In Matthew’s version of this story, the accent lies on faith: “Great is your faith” (verse 28; contrast Mark 7:9). The woman’s “great faith” is reminiscent of the earlier Gentiles in Matthew, such as the Magi and, more explicitly, the centurion in 8:10. This woman thus becomes a kind of first-fruits of Jesus’ final Great Commission to “all nations.”
Indeed, like the Magi at the beginning of this gospel and the disciples at the end of it (2:11; 28:17), this woman is said to adore Jesus (proskynein–15:25).
Psalm 81 (Greek & Latin 80): In the normal circumstances of our daily lives, the abrupt, loud blowing of a horn can serve as a notable stimulant to advertence, a feature that explains why we equip our automobiles, boats, and trains with such a device. This rousing quality of the horn is also the reason we sometimes introduce “events” with what is called a fanfare. Whatever the musical value of the thing, the shrill blast of a horn is likely to attract some measure of attention.
If, however, a number of other extraordinary, distracting phenomena are taking place at the same time, it is possible to miss even the loud sounding of a horn. Thus, when we read of all the marvels that accompanied Moses’ reception of the Law on Mount Sinai, it is altogether possible for us not to notice the sustained and sonorous wail of a ram’s horn. Nonetheless, it was not lost on the Israelites who were present (Ex. 19:16, 19) nor on the early Christian reader who commented on the “sound of a trumpet” that accompanied that event (Heb. 12:19).

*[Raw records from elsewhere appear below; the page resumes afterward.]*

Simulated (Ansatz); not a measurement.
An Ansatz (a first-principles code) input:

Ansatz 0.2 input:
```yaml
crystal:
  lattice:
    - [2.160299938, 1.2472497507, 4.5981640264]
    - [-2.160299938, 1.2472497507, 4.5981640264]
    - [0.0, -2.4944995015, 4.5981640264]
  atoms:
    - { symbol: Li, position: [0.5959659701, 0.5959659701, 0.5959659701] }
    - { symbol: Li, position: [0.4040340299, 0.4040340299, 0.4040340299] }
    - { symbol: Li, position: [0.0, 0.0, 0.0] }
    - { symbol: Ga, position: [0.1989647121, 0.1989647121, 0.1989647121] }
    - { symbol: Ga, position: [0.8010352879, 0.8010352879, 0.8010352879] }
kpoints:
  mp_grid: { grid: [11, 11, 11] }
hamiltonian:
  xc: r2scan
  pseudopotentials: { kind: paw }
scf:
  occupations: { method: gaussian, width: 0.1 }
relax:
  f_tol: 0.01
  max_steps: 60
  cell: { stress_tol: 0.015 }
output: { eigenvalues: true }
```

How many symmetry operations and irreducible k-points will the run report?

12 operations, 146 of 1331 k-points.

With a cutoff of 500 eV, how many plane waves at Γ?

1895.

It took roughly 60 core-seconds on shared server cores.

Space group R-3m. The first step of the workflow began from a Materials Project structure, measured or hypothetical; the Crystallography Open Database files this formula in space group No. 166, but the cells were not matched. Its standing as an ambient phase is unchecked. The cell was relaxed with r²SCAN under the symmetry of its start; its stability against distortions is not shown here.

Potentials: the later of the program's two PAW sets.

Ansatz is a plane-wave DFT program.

This psalm, prescribing the blowing of this ram’s trumpet in the context of liturgical worship, links this context to the singular events of the Exodus: “Rejoice in God our helper, raise an ovation to the God of Jacob. Raise the song and roll the drum; strum the dulcet lyre and play the lute. Intone the trumpet of the New Moon, the famed day of your feast. For a command is ordained unto Israel, a decree of the God of Jacob. He made it a statute to Joseph, when he went out of the land of Egypt and heard a tongue he did not know.”
Thursday, March 3
Matthew 15:29-39: Like Mark, Matthew has a second account of the multiplication of the loaves. This account is often called “the multiplication for the Gentiles,” because of several elements in the story suggesting its transmission in a largely Gentile setting. For example, the Lord’s reluctance to send the people away suggests that they have come “from afar” (as indeed Mark 6:3 explicitly says), a common way in which the early Christians spoke of the calling of the Gentiles. Thus, Jesus is here portrayed as multiplying for the Gentiles the “crumbs” that the Gentile woman begged for in Matthew 15:27.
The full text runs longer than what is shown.